Departing Dublin Port last night was a small cruiseship when compared to the giants of the industry yet this caller is one of the most prolific visitors and on the Irish Sea this season, writes Jehan Ashmore.
The diminutive Corinthian of just 4,077 gross tonnage and a capacity of 110 guests had arrived from Douglas, Isle of Man from where the Maltese flagged vessel last month was among a quartet that formed a 'Week of Maidens' calls throughout Manx waters.
Prior to the Isle of Man, Corinthian called to Belfast Harbour as a regular and likewise in Dublin the Valletta registered ship has berthed on several occasions this season in the 'Docklands' quarter. This waterfront area once dominated by warehouses and cranes is now occupied by finance houses and appartments lining the Liffey quays between the city-centre and the Tom Clarke (East-Link) bridge.
With an overall draft of just 4m and 88m in length Corinthian easily made a transit of the bascule bridge and took a specific berth upriver along Sir John Rogersons Quay. Along this stretch is a legacy of the Dublin Docklands Development Authority which designated a south quay berth to encourage shipping activity to the quarter.

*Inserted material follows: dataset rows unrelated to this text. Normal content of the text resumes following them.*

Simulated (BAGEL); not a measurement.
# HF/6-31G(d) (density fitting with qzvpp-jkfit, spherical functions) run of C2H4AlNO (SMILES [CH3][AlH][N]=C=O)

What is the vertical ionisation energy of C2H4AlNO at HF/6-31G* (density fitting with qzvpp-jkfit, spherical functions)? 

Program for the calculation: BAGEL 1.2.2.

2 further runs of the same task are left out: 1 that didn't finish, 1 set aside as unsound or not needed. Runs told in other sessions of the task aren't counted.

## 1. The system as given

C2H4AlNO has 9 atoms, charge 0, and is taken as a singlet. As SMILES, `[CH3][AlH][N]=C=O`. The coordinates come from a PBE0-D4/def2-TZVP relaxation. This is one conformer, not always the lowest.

Instead of routine tea-time departures as typical of the majority of callers, Corinthian had spent a lenghtly stay. The Italian built ship launched for Renaissance Cruises and operated by subsequent owners until acquired by GCL in 2014 departed Dublin Port last night at 23.00hrs and made an overnight passage to Fishguard, Wales.
The port in Pembrokeshire operated by Stena Line Ports this year is scheduled for 33 callers, the majority of those will be carried out by Corinthian totalling 11 visits this season. Among these cruiseships so far to visit this scenic setting on the Pembrokeshire Coast National Park was Variety Voyager a vessel more akin to a private superyacht.